Wednesday, May 30, 2018

More thoughts on A Wizard Alone and representation in fiction

I learned I was autistic and A Wizard Alone came out, within months of each other. This was a book I had preordered, a series that was my favorite series. It was something that I knew was going to be devoured and loved, because Young Wizards was my life at the time.

And this was when I found out that I was autistic. When suddenly, there was an autistic character in the latest book of my favorite series. And I read this book repeatedly. Whenever I needed anchoring I read this book. This book did not leave the side of my bed, because there was a character like me in a book that already meant so much to me.

And on the flip side, I could never stop being aware that it was wrong to be like me according to this book. It was good to stop being autistic. It was bad to be autistic. When I wasn't reading this repeatedly and living on the Young Wizards forums, I was living in autistic spaces, repeating amongst voices the word neurodiversity, saying that it wasn't bad to be me, being me, and trying to be loud, while not knowing how to be, as a teenager.

I was living this life where the thing grounding me, was a book that was important to me because it was already my favorite series, and was important to me because it had an autistic character, no matter how much that autistic character didn't look like me or move like me or think like me, no matter how much if the word autism wasn't said I wouldn't relate, because this larger family of autistics was a family I belonged to, and this character was someone who was like me and this mattered.

And I was living this life where this same thing that was grounding me was telling me I was wrong. And where I was going and spending large amounts of my time telling people that acting like this book was wrong, though not naming it by name.

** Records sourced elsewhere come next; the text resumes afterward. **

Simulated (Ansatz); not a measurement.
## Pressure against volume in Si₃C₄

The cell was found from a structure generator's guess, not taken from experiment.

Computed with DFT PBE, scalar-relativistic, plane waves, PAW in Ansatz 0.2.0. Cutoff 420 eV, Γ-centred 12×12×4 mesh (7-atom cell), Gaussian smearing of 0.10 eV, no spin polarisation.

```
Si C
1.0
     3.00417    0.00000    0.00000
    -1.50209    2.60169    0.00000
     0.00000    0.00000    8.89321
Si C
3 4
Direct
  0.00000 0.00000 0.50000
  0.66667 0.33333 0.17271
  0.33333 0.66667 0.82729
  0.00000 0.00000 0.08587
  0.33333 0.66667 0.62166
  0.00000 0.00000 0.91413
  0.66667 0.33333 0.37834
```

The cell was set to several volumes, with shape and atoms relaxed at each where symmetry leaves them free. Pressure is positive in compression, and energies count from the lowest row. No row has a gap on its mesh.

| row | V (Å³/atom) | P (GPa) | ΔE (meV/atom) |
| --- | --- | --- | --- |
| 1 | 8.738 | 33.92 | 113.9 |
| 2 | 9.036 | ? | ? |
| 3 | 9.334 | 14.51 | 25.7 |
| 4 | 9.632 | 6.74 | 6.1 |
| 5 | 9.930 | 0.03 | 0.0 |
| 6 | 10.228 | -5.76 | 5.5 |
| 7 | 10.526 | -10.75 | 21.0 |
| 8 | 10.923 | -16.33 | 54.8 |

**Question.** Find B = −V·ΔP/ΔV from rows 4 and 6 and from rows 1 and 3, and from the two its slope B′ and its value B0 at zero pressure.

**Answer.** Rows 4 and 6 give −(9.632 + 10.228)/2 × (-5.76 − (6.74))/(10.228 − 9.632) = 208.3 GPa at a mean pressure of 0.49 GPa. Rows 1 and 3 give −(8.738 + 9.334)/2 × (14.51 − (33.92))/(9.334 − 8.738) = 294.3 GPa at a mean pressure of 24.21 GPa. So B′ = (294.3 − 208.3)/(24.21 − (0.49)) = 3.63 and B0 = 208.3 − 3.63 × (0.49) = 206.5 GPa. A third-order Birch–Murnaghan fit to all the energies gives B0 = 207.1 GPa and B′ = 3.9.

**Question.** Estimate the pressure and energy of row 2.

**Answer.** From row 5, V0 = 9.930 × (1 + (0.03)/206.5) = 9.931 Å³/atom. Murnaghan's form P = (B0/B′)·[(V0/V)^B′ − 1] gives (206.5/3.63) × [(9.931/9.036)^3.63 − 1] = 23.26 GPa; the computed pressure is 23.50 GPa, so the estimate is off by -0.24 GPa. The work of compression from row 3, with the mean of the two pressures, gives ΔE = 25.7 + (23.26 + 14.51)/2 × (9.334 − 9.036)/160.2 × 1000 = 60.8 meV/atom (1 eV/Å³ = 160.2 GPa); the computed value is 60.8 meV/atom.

This was what I needed, because what I could find for fiction at this point in time with autistic characters were stories and characters that weren't like me and that said that autistic was bad. Latching on to one of these stories, where a character wasn't like me and it was wrong to be autistic, but it was a world and series that I loved made sense, because there was still autistic. Because I could cognitive dissonance and dissociate away the parts which said, but you're not supposed to be this way. Because I could be, this is important, autistic is important, autistic fantasy is important.

And when the NME came out, this meant no longer was I needing to pretend in order to protect myself. While at this point this was no longer that book that I was holding myself together with, it was a book with that history to me, from a series where I buy every book the moment they're available, and a community which I grew up with.

I didn't need to keep saying "but it's okay, I like this book even though I wouldn't accept this from any other book, because it's important enough to me in other ways", because now it was fixed, now it was okay to be autistic, now this character looked far more like me than the previous edition's had (though still we're very different, because all autistic people are different). Now it was a book I was not afraid of recommending to people, and was instead one I wanted to recommend, because it was not only important, it was important, and had an autistic character like a character who actually felt autistic, not like the label was attached, and it was okay to be autistic.

These changes matter. Representation matters.

But what also matters is that it wasn't as huge of a deal as I would have expected when the NME came out. It mattered a lot because of the importance of YW to me, and because it was fixing a book that was problematic, but while I couldn't find books back when the first edition of A Wizard Alone came out where autistic wasn't wrong, now I can find these. Now I've read many. Now autistic authors writing autistic characters is a thing I can search for and choose to read and I know how to do that. Now fanfic with autistic characters isn't difficult to find. It wasn't as huge a deal because the a change in amount of fiction I can find with autistic characters does exist. And that matters too.

There still needs to be more. And we need more PoC autistic characters, and nonspeaking autistic characters, and in general more autistic characters which don't fit the norm that currently exists in fiction. At this point, I'm not looking to a book that wants to cure me because I feel alone and like I'm the only autistic person in the world and that matters. And others need that level of, not being alone, fiction recognizes they exist, too.